Union leaders say they favor the policy used in Tampa. There, officers can chase violent criminals, car thieves and burglars.
University of South Carolina criminal justice professor Geoffrey Alpert has studied the issue ever since municipalities first awoke to the collateral damage of such pursuits in the 1980s.
"Those that are changing are becoming more restrictive," Alpert said. "This would be bucking the trend and I think it would be a mistake."
Tampa Bay endured a deadly decade of pursuits when 20 people were killed in high-speed chases from 1993 to 2002.
In the 1990s, Tampa and Hillsborough leaders had to defend their pliant chase policies in the face of a few high-profile deaths involving juvenile car thieves and innocent bystanders. Those policies have grown stricter, but still permit chasing stolen cars.

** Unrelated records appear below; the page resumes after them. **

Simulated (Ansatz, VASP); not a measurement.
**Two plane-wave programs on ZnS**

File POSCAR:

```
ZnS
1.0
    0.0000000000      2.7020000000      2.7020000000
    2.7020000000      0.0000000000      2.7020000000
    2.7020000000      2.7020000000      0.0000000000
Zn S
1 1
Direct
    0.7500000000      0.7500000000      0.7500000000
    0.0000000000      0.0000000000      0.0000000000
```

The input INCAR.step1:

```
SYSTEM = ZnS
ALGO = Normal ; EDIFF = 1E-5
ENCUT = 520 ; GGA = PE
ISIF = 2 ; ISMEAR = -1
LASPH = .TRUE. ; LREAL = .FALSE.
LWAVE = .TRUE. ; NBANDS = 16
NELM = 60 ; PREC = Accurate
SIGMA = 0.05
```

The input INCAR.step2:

There's also a financial risk.
The Florida Supreme Court ruled in 1992 that law enforcement agencies are liable for their pursuits. The case stems from an infamous 1984 Pinellas County chase. Three agencies chased a mentally ill suspect until he crashed into two sisters from Palm Harbor at 100 mph. Susan Brown, 23, and Judy Brown, 20, both died.
Another pursuit led Indian Rocks Beach to disband its police force in 1993. They chased a drunken driver who ended up smashing into Michelle Elstro, 21, killing the Largo woman.
An investigation later found the officers violated pursuit rules and one may have lied about his actions during the chase.
Chases are risky; so are the alternatives
Police have other options for catching car thieves, said Alpert, the criminal justice professor.
In New Jersey, for example, a specialized unit uses a helicopter and license plate scanner to locate the cars, then boxes them in with reinforced SUVs.
The city's police unions hope to eventually be given latitude to use other methods — like using cruisers to block fleeing vehicles.
Other agencies use them, but in St. Petersburg, only specialized units can.
One tactic Harmon said he will consider is using spiked sticks to puncture tires. Other agencies use them, but the chief thought they were too dangerous for his officers to use.
There's a reason why he has always resisted such tactics and why the pursuit policy is as conservative as it is, Harmon said.
"If I really thought it had an impact on crime," he said. "I would have considered changing it a long time ago."